I'm attempting to do dimensionality on the data to determine the dimensions on which the faces vary as far as ratings are concerned. After normalizing for average attractiveness rating given to each face, I find that most of the covariance is coming from correlations between ratings of faces that were presented near by one another, as in the matrix below, where there are positive correlations near the diagonal and negative correlations if one moves some ways from the diagonal:
It seems that each rater was anchoring on an implicit moving average. When I do principal component analysis, the first principal component seems to be picking up primarily on this effect. I would like to correct for the effect.

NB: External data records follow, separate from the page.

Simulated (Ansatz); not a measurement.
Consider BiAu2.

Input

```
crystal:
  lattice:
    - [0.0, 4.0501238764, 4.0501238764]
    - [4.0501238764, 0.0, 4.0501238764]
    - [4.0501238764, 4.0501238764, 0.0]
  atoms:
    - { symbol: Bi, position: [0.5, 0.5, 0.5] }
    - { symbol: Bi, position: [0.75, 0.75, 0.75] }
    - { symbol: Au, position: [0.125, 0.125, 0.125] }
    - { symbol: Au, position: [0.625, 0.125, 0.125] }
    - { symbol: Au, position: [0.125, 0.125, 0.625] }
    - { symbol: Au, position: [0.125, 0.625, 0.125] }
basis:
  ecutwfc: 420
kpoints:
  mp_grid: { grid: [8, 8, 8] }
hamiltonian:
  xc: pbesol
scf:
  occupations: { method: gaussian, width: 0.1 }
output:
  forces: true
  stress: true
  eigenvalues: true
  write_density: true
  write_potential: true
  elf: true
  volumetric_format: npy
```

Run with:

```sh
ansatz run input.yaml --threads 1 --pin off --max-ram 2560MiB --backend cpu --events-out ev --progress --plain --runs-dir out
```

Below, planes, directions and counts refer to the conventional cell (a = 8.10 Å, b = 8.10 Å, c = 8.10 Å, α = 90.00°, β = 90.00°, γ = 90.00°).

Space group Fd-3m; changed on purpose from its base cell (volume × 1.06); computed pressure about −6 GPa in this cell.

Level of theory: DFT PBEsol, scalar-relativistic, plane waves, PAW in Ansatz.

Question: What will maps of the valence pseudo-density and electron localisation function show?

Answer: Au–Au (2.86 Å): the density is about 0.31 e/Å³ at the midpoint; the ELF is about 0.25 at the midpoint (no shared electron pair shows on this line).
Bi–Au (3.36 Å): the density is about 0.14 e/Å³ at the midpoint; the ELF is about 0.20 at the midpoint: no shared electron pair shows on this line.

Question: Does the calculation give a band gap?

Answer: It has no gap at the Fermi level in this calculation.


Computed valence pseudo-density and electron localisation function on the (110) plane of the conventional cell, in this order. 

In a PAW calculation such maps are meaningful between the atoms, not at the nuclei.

Autoregressive integrated moving average time series forecasting seems relevant here, but I'm unclear about how to implement it appropriately in this context. I tried what Zach suggested in response to the question Estimating same model over multiple time series, namely to convert the data to a single time series and use auto.arima from the "forecast" library:
library(readr)
library(forecast)
library(corrplot)
library(Matrix)
mdf = read_csv("~/Dropbox/mdf.csv")
s = unlist(lapply(1:nrow(mdf), function(i){as.numeric(mdf[i,]}
len = ncol(mdf)
fit = auto.arima(s[1:(30*len)])
a = Arima(s, model = fit)
mat = Matrix(a$residuals, nrow = nrow(mdf), ncol =ncol(mdf))
corrplot(cor(as.matrix(mat)))
but I found that doing this purged the data of all correlations, whereas I just want to strip out the correlations due to order effects.
Any suggestions would be much appreciated!